Graph-based decoding combined with deeplearning for named entity recognition

Multi-word expression (MWE) detection is a challenging Natural Language Processing (NLP) task that consists in finding isolated tokens or sequences of tokens that form high-level structures (i.e. multi-word expressions). Naively, this can be regarded as a sequence labeling task, which in fact influenced legacy MWE methods to use this strategy. In fact, this is not far fetched, since this approach has yielded highly accurate results so far. However, we have to point a couple of task-specific details:

Sparsity: Inside an utterance there are only a couple of tokens that must be labeled as named entities or multi-word expressions. This actually yields data sparsity and could bias the model towards not identifying any of the tokens as part of a multi-word expression;
Overlapping: MWE corpora contains many examples where high-level entities share tokens among each other. There are several ways in which this issue can be mitigated, for instance training several different classifiers for each type of label;
Long spans: It is often the case that MWE tokens are distantly distributed across a single utterance. Classical classifiers and even modern LSTM-based approaches are unable to detect such long range dependencies (though the later mentioned approach should), mainly because these cases are rare inside the training data and there is insufficient statistical evidence to support them.

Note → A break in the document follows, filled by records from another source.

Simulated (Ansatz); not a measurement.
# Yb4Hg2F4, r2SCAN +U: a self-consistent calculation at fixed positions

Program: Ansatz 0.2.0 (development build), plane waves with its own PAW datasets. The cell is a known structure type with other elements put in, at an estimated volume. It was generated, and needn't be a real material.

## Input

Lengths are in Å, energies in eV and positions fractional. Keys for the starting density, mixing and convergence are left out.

Our Named Entity Recognition (NER) system employs Graph-Based-Decoding (GBD) over a hybrid network architecture composed of bidirectional LSTMs for word-level encoding, with a MultiLayerPerceptron for detecting links inside entities and a unidirectional LSTM for label estimation:

We are currently working on integrating the NER branch into master. Until then, you can check out the source for the GDB-NER system at this repository, see the results obtained on the PARSEME corpus here. If interested, we also encourage you to read our paper draft

Our graph-based encoding/decoding strategy is able to cope with overlapping high-level entities and large spans between tokens, by forcing the model to focus on the dependencies between tokens that belong to the same expression. We start off with a sequence of words as input, and convert it into a sequence of fixed-sized vectors (by combining lexical and morphological attributes for every word). After this, we use two stacked Bidirectional LSTM (BDLSTM) layers, obtaining a list of vector embeddings for each word inside the original sequence. Next, we take each vector from the internal representation and we split it using three parallel $tanh$ layers into 3 separate "projections".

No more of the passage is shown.